When you create a blog with few restrictions on it and start posting, it's like putting a message in a bottle and dropping it off a cliff into the sea. You have no idea what the results might be.
In addition to maintaining my own blog, I follow several of them, I'm active on Facebook, and I'm a member of a genealogy group on LinkedIn. I'm a great believer in posting info anywhere and everywhere because you never know where a person might be searching. Also, posting anywhere and everywhere improves your chances of having your entry turn up in a general search using a search engine...any search engine.
Responding to a Question Pays Off in Unexpected Way
The LinkedIn group is particularly active. Members of the group post questions. I read them and the responses, and occasionally post a comment myself. One post that came through recently was asking for tips on newspaper research.
If you've read just a few posts on my blog, you'll see I'm in constant pursuit of obituaries along with other newspaper articles so that I can post information on Find A Grave. In response to the LinkedIn question, I posted a comment with links to examples of successes in my blog. I've been told that part of the value of my blog is that I tell readers how I'm doing what I'm doing rather than simply reporting my successes...sort of case studies on the go.
Well my email this a.m. brought an unexpected result. A fellow researcher and LinkIn genealogy group subscriber (Betty) seems to have read my post on LinkedIn and followed the links to read the posts that I included as examples. One of the examples was the Hinerman post. In that post, I lamented that I have all of this info about Hinerman but I can't add it to Find A Grave because all I know is that she's buried in Belleville, Illinois. I did a quick look for an index in Illinois but didn't find much that would help. Since I do zero research in Minnesota where Hinerman died, I moved on to other searches.
In her email, Betty sent me an address for the Minnesota Historical Society, which has a death certificate index. For $9.00, you can order copies online (I ordered). As Betty pointed out to me in her email, death certificates frequently include burial locations or the local funeral home that might be able to tell me where Hinerman is buried.
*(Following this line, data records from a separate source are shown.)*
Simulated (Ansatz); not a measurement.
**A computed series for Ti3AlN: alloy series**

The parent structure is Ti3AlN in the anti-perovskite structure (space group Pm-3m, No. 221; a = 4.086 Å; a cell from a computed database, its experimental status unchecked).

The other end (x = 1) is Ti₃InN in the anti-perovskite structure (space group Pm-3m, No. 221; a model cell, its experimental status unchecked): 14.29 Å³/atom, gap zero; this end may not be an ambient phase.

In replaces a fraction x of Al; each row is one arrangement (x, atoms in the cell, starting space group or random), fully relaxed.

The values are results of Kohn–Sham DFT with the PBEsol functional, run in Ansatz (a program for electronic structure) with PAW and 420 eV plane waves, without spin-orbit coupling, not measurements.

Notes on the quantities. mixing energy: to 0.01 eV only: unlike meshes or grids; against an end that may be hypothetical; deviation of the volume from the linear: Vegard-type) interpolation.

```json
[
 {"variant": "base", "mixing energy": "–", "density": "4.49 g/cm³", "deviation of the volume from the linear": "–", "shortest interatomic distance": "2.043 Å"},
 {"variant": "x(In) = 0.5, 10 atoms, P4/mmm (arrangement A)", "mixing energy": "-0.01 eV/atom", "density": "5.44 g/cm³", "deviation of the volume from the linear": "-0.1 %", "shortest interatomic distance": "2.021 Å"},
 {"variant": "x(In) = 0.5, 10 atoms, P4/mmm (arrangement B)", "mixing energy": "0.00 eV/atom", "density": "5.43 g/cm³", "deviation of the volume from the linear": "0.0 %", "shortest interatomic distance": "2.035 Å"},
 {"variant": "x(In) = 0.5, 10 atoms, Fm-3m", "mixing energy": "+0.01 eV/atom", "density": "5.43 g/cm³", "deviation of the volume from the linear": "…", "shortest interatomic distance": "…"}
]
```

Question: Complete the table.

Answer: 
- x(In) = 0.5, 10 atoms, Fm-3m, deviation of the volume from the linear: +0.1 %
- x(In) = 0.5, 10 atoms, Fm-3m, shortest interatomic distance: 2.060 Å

Betty also suggested I try Random Acts of Genealogical Kindness for a volunteer. Again, if you've read my blog, you know that RAOGK is near and dear to my heart. However, I decided that $9.00 was cheap enough that I just ordered the certificate. The $9.00 is also a passive way to donate to a historical society...another activity I try to engage in as much as I am able.
Upshot of this Post
Responding to other people's questions--attempting to help--frequently is returned in kind. However, no one will know about your questions/problems unless you're out there and engaged in the give and take of information. My advise to any genealogist is to get involved in technology. Being engaged in technology allows you to advertise your project and your challenges. Kind strangers...who sometimes turn out to be distant relatives...will help you when they know what you're looking for. You can see that truth time and again in posts on my blog. Creating a blog is easy, interactive, and fun. So if you've hesitated, you might want to reconsider and get in on all the action.